At another time he writes:

“The deplorable frivolity of these times is one of their worst signs. I find it the saddest of all. Would that one could hope,

“When the hurly-burly’s done,

When the night is past and gone,”

that things would come right again. But moral nights are not as physical ones. The latter bring us dreams which the dawn of day dispels. The moral nights are full of the feverish dreams of mankind, and they have no certain limit as to time. They go crescendo from error to folly, until the awakening at the end of a completed, comet-like course of misery.”

We have mentioned Stolberg’s warm love of his country. Prince Francis Fürstenberg said of him during the time of the humbling of Germany under the yoke of Napoleon: “I know, and have known in my long life, many of the noblest men in the nation, but I saw none surpass Stolberg in genuine love for the Fatherland. His German and imperial heart is pure as gold and shines like a diamond.” The epithet imperial sounds odd to our ears; it is an allusion to his belief that the Empire of Germany, such as it existed just before the Congress of Vienna, was the proper representative and bulwark of the nation. He blamed the Emperor Francis very strongly for laying down his time-honored dignity later on, and contenting himself with a local title which severed his interests materially from those of Germany at large. He also saw in this withdrawal of imperial authority and protection over non-Austrian countries a danger to the Catholic faith, and a possible interference of Protestant powers in the communications between Catholic German states and the Holy See. But concerning the ever-vexed question of the Rhine frontier his patriotism was quick and hot; he wished that in the new partition at the Congress Alsace and Lorraine should be given back to Germany, and lamented the injudicious behavior by which some of the German troops had spoilt the evidently favorable state of mind of the Alsatians during part of the disturbances on the frontier.

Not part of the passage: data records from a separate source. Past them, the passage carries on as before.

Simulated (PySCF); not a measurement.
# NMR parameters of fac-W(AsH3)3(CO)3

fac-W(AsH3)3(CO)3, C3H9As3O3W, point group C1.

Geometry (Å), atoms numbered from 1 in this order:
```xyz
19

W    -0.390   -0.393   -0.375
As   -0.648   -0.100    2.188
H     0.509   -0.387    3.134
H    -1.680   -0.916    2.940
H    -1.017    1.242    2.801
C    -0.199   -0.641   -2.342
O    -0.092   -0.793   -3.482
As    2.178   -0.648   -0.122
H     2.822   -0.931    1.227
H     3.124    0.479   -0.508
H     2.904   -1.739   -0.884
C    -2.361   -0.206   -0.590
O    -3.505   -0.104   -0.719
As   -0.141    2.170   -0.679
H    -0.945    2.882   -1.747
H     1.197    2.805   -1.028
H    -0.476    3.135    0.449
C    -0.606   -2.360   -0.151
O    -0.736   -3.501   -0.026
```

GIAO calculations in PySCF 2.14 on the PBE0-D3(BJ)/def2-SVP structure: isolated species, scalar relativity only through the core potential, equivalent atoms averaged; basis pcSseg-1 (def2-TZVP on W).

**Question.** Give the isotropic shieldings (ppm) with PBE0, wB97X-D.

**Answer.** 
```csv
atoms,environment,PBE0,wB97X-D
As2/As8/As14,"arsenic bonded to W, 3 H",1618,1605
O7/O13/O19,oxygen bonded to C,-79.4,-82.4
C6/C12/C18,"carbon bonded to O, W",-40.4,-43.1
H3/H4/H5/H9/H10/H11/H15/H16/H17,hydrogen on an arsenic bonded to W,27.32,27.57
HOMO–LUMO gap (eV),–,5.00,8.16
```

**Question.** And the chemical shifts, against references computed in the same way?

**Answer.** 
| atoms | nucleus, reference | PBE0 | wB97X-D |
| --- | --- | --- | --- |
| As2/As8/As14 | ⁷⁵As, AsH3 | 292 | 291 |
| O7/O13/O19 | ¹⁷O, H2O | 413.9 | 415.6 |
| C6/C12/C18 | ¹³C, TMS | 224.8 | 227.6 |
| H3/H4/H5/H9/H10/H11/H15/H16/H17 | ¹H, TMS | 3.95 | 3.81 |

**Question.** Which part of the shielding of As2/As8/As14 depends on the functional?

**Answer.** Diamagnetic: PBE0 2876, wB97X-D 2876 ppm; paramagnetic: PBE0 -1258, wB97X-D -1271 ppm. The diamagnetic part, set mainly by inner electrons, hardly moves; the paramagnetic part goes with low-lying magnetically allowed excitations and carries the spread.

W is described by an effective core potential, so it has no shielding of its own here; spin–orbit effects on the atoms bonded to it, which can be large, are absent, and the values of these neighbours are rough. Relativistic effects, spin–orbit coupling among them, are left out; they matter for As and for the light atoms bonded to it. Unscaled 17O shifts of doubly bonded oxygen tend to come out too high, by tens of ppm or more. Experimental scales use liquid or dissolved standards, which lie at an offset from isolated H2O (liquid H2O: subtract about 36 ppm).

“Eighteen months ago,” he writes in 1815, “the Alsatians were very well disposed, came to meet our troops with flags and received them with ringing of joy-bells; then came the Bavarians, the Badeners, and so on, and behaved so as to make them hate us. We all talk of our wish to reunite our once torn-away brethren with Germany, but we have angered them instead and are burning their towns and villages. My hair stands on end and I could weep tears of blood at the thought.”

Early in the century, a few weeks after his conversion, Stolberg wrote thus to Princess Gallitzin:

“True patriotism embraces the highest good of the people in all things: the blessings of faith, those of law, of freedom, and of morals. It can never follow the path of forcible overthrows and of revolution, nor covenant with an outside enemy, nor lend itself to the service of injustice, even when a seeming and momentary advantage is to be gained by such service. What a disgrace for us Germans is the Franco-mania that reigns among us—the cap-in-hand alliance with the Corsican adventurer, who is spreading horror and desolation among us and knows no right but that of the sword. What undermines all our strength, and will sink us even lower and lower, is not only the jealousy and spirit of aggrandizement current among the German states against the empire and the emperor, the fawning on the French with the hope of getting their help to win new slices of territory, but far more the weakened character of the whole people, and their want of moral energy and good feeling—the result of the unbelieving philosophy and immoral literature that have unnerved the nation.”

Just as impartially he condemned in after-years, when German patriotism had spread with a sudden rush from the field into literature, the “coarse Teutonism” which rejected every refinement of foreign origin, maligned every foreign custom, and made patriotism ridiculous by enjoining upon it to be no less than rabid. He then defended all that was reasonable and applicable to German life, all the praise-worthy customs, books, and improvements that fashion had turned suddenly against. He had earned a good right to be independent; for four of his sons fought in the different German armies that overwhelmed Napoleon after the retreat from Moscow, and one, his son Christian, a brave boy of eighteen, died at the battle of Ligny. His two sons-in-law also, fathers of large families of young children, were in the national army, and the greatest enthusiasm was felt by all the members of the family, old and young, for the cause which Stolberg called “ours, God’s, Europe’s, mankind’s, and the right’s.”